Avoiding n+1 requests in GraphQL, including within subscriptions

Published in

Slite

4 min readJul 5, 2017

Note: this article will not make much sense unless you know the basics of GraphQL, an awesome technology we use at Slite. We recommend you get a brief understanding of it before going forward. Here are some resources.

What are n+1 requests?

n+1 requests are the most obvious optimisation issue one might encounter when writing a GraphQL backend. It’s easy to illustrate with a simple relation: let’s say you have a User type which has a relation to an Address type.

type User {
  id: ID
  address: Address
}type Address {
  id: ID
  streetName: String
  city: String
}

Now, let’s assume you have a simple query returning a list of users, a client might do this query:

query GetUsersList {
  userList {
    id
    address {
      id
      streetName
    }
  }
}

That’s it for the context. Now to understand the issue we have to follow the GraphQL flow of resolution:

First step: somehow, the userList query resolver will return a list of users by making, most likely, one single query to the store

const resolvers = {
  query: {
    userList: (root) => {
      return db.users.all()
    }
  }
}

Second step: for every n users of this list, GraphQL will need to resolve the address attribute. This means it will go through the address resolve function n-times, most likely triggering n requests to your datastore.

const resolvers = {
  User: {
    address: (user) => {
      return db.addresses.fromId(user.addressId)
    }
  }
}

This is what the “n+1 requests” expression comes from.

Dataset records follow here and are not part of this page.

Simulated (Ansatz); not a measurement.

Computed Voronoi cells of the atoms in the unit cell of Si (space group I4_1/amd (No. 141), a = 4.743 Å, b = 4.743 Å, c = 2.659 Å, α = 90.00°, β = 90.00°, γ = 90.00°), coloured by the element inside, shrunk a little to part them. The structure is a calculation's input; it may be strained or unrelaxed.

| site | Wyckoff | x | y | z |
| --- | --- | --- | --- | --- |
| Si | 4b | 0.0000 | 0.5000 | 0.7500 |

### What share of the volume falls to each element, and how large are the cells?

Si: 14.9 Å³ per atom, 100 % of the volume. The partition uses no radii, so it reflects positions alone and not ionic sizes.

In 99% of cases this is a very suboptimal way to fetch the several elements. It is very likely that your datastore allows you to fetch many items at once with something like: db.addresses.fetchFromIds(addressIds)and this is how we want to do it.

dataloader: the simple way to avoid n+1s in GraphQL

dataloader is a quite simple module, once again contributed to the community by facebook, that does two things:

caching of similar requests
batching of single item request to grouped requests

The first feature is useful if, somehow, you end-up requesting the same entity several times during the same request. That might help in that case but won’t solve our n+1 issue.

The second one will: instead of directly fetching our address from the user.addressId, we’ll queue the request in a dataloader. The dataloader will gather all the addressIds for sometime and at some point (nextTick), will make a single request using the resolve function we’ve set it up with. The dataloader’s documentation gives us a clear idea of how we would do that:

First we’d declare that a new address dataloader should be created for each request and attach it to the context.

function createRequestContext() {
  return {
    dataloaders: {
      addresses: new Dataloaders(function fetchAddresses(addressIds)  {
        return db.address.fetchFromIds(addressIds)
      })
    }
  }
}

Then change our User.address resolver to something like:

const resolvers = {
  User: {
    address: (user, context) => {
      return context.dataloaders.addresses.load(user.addressId)
    }
  }
}

That’s it. Now the User.address resolve might be called many time but the passed address IDs will be gathered by the dataloader and the db.addresses.fetchFromIds function will be called once.

Simple enough, isn’t it?

the case of GraphQL subscriptions

With the current graphql-subscriptions implementation, you have only one chance to setup a subscription context with the onOperation callback. Which means you can only create the dataloaders you need once, when the subscription is made. Because dataloader acts as a cache, it won’t even try to refetch data it already fetched in a previous subscription query execution.

To illustrate the issue: let’s assume you’ve subscribed in such way:

subscribe UserUpdates {
  userUpdated {
    id
    address {
      id
      streetName
    }
  }
}

You update the user a first time, the address is resolved and cached. Somehow the address is updated. Now you update the user another time: as it was cached, the initial version of the address a would be returned. Shame 🔔.

a twisty but deceptively simple solution

Ideally, we’d love to be able to create a new dataloader everytime a query is made but that’s not possible yet.

We could also disable the caching, which dataloader let’s you do super easily:

new Dataloader(resolveBatchFunction, { cache: false })

The problem is that it also disable de-duping of similar ids.

We’ve found a solution within the dataloader documentation but it wasn’t exposed as a solution to the subscriptions case. The solution is to manually clear the cache everytime a batch is resolved using the dataloader.clearAll() function.

With the help of a simple helper, you can set that up quite easily:

function makeSelfClearingDataloader(resolveBatchFunction) {
  const dataloader = new DataLoader((ids) => {
    dataloader.clearAll()
    return resolveBatchFunction(ids)
  })
  return dataloader
}

Now we update our context creating function:

function createRequestContext() {
  return {
    dataloaders: {
      addresses: makeSelfClearingDataloader((addressIds) => {
        return db.addresses.fetchManyFromIds(addressIds)
      })
    }
  }
}

Done!

Now the cache we’ll be cleared before the batch is resolved so further calls to load will be resolved on their own instead of using the result of the batch that is about to be resolved.

it means nothing without a few metrics

Unmeasured optimisation have no sense, we should never rely on guts feelings. So here is a single measure that’ll easily prove the value of dataloader:

In our API, we tested the impact on a query returning roughly 400 items (so 400+1 requests). Without dataloader: 20 seconds. With dataloader: 200ms. While 200ms isn’t amazing, it’s not that bad for a 400 items list but the ratio is what matters: 100x improvement is what we are looking at. Proof is given.